Thursday, May 19, 2011

There is a crack, a crack in everything. That's how the light gets in.  -- Leonard Cohen


Wednesday, May 18, 2011

An Hour before Dinner

Whenever we visited John's parents (and probably when we didn't) right around an hour before dinner, one of them would ask the other "What would you say to a wee bit of Scotch?" The other would answer, "Hello, wee bit of Scotch."

This is not the kind of thing you think you're going to miss when they're gone.  Just something to keep in mind.

Tuesday, May 17, 2011

Songs from a Room

A friend of mine told me her father had made a list of everything he'd ever wanted to do before he died, and that he was systematically going through and doing everything on the list one by one. I thought that was a wonderful idea, started to think about what I'd put on my list, and immediately hit a snag.

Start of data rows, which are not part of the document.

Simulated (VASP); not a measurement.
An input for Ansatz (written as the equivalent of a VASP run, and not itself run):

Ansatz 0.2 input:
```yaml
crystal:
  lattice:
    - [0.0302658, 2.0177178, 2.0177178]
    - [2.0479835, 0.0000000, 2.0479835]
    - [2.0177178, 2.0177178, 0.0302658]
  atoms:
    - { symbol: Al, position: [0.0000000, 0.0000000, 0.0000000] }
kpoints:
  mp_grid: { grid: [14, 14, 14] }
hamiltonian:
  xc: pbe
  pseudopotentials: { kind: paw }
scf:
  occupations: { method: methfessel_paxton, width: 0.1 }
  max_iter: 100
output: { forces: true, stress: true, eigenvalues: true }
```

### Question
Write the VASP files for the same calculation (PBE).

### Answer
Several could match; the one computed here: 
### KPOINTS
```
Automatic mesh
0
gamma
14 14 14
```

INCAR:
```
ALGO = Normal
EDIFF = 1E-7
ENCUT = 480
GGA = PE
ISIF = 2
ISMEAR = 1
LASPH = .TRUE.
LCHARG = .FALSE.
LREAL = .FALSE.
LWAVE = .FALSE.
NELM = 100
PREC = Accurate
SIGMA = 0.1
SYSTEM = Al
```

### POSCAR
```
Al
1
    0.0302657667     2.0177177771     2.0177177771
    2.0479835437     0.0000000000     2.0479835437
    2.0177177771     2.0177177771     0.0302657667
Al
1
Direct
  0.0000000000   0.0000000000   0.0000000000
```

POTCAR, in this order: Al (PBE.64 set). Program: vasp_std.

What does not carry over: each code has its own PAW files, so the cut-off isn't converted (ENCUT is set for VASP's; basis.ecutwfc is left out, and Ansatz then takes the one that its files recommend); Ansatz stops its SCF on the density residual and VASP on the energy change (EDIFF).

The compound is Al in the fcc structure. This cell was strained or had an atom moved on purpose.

I'm pretty sure sleeping with Leonard Cohen is one of the goals on my list that just isn't going to happen. I believe this may be yet another instance in which the phrase "You can do anything you want to if you want to bad enough" is exposed as one of the more profoundly cruel untruths our parents tell us as we're growing up.

Nonetheless, sleeping with Leonard Cohen (well, not sleeping, exactly, but I'd settle for that. Hell, neither of us is as young as we once were.) is something I've wanted to do ever since the summer I was 19 and discovered his album, Songs from a Room. Before that I hadn't been aware he was a songwriter. I'd read Suzanne in a poetry anthology. Freshman English. Modern Literature. We were supposed to be studying the poem on the opposite page, but I fell in love with Suzanne and I wrote a paper about that poem instead. I got an A-. In case you were wondering.

And then, maybe a year later, I found Songs from a Room.

People talk about the song or the book or the teacher who changed their life, and sometimes they mean it and sometimes they don't, but that album... that album... that album gave voice to the world inside my head. Inside my heart. Inside my dreams.

That album spoke for me. Spoke of me. Made real the world I had created from songs and poems and memoirs. Magazine articles. Pictures. Overheard conversations. Listening to those songs was like listening to myself. I played it every day, all summer long. That Fall I ran away from home.

In truth, looking back 40 years on, I didn't really want to sleep with Leonard Cohen (which is probably just as well). In truth, I wanted to be Leonard Cohen. Failing that I wanted to be Suzanne. Failing that, I wanted to be Marianne.

How many women, I wonder, have slept with how many men who were really only stand-ins for the person they wanted to be?

I am at a turning point in my life. I am more than halfway through, even counting the longevity of my ancestors. I am not the person I was hoping to become. I have not achieved the things I hoped to achieve. I have no idea how realistic my ambitions were or how valid my self-disappointment is. I am well aware I don't think like other people, don't hold the same standards, and am no kind of reliable judge in these matters. I have come to understand that I started out far more wounded than I realized at the time and that I may owe Leonard Cohen an even greater debt of gratitude than I thought.

Because of him, I got some wild adventures and some very satisfying sex, at least one great poem, and lots of great stories. And I got a small sip of a world that was already slipping away before it disappeared for good.

Sometimes I think if I just try hard enough (and want it enough) I could recreate it. Sometimes I feel it as an ache somewhere in the vicinity of my rib cage. Always I am grateful that I got that taste, and those memories.

And if I never became Leonard Cohen (speaking metaphorically, of course), I know that I was sometimes Suzanne, a Sister of Mercy more often than was probably wise, and maybe even somebody's Marianne.

Sleeping with Leonard Cohen was never the point. It was just the dream I used to launch my life.